Layer Consistency Matters: Elegant Latent Transition Discrepancy for Generalizable Synthetic Image Detection¶

Conference: CVPR 2026 arXiv: 2603.10598 Code: https://github.com/yywencs/LTD Area: Image Generation / AI-Generated Image Detection Keywords: Synthetic Image Detection, Layer Transition Discrepancy, CLIP-ViT, Cross-Domain Generalization, Dynamic Layer Selection

TL;DR¶

This paper identifies that real images exhibit stable layer-wise transitions in intermediate feature representations within a frozen CLIP ViT, whereas synthetic images exhibit abrupt attention shifts at intermediate layers. Based on this observation, the paper proposes Layer Transition Discrepancy (LTD) to model this difference, achieving mean Acc of 96.90% on UFD, 99.54% on DRCT-2M, and 91.62% on GenImage, surpassing all prior state-of-the-art methods.

Background & Motivation¶

Background: Generative models (GANs, diffusion models) produce increasingly photorealistic images, making the distinction between real and synthetic images an urgent challenge. Existing detection methods fall into three categories: (1) spatial texture/frequency-based methods (CNNSpot, NPR, FreqNet)—relying on model-specific artifacts with poor cross-domain generalization; (2) diffusion-model-specific detectors (DRCT, LaRE2)—underperforming on GAN-generated images; (3) frozen CLIP-based methods (UnivFD, RINE, FatFormer)—leveraging pretrained semantic features.

Limitations of Prior Work: Low-level artifacts (frequency, texture) shift as generative models evolve, causing detectors to learn model-specific biases. Among CLIP-based methods, UnivFD uses only the final-layer features, ignoring low-level information; RINE and similar methods aggregate all layer features but introduce noise from irrelevant information.

Key Challenge: A generalization-capable detection cue is needed that is agnostic to specific generative models—one that neither relies on particular artifacts nor fails to capture the essential differences between real and synthetic images.

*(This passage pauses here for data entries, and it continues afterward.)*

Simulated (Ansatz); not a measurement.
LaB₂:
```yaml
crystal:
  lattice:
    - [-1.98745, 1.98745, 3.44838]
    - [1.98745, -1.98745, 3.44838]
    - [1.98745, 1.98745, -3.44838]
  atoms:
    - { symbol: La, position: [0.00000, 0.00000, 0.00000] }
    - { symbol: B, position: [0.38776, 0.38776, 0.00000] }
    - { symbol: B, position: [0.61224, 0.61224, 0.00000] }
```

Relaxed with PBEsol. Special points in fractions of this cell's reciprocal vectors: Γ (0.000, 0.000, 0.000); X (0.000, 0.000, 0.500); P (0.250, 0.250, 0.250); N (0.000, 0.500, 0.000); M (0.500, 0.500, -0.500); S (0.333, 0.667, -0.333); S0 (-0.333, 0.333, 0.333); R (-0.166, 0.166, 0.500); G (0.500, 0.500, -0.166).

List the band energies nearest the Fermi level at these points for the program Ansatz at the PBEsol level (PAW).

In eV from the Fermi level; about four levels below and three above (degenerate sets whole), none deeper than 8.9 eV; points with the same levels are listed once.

Core Finding: By analyzing cosine similarity and L2 distance between features across CLIP ViT layers, the paper finds that real images maintain stable semantic attention consistency across intermediate layers (smooth inter-layer feature transitions), whereas synthetic images exhibit abrupt foreground/background attention shifts at intermediate layers (large inter-layer transition discrepancy). This phenomenon likely arises because generative models prioritize pixel-level fidelity and high-level semantic alignment but lack strict physical constraints, preventing them from maintaining continuous spatial correlations when integrating texture into structure at intermediate layers.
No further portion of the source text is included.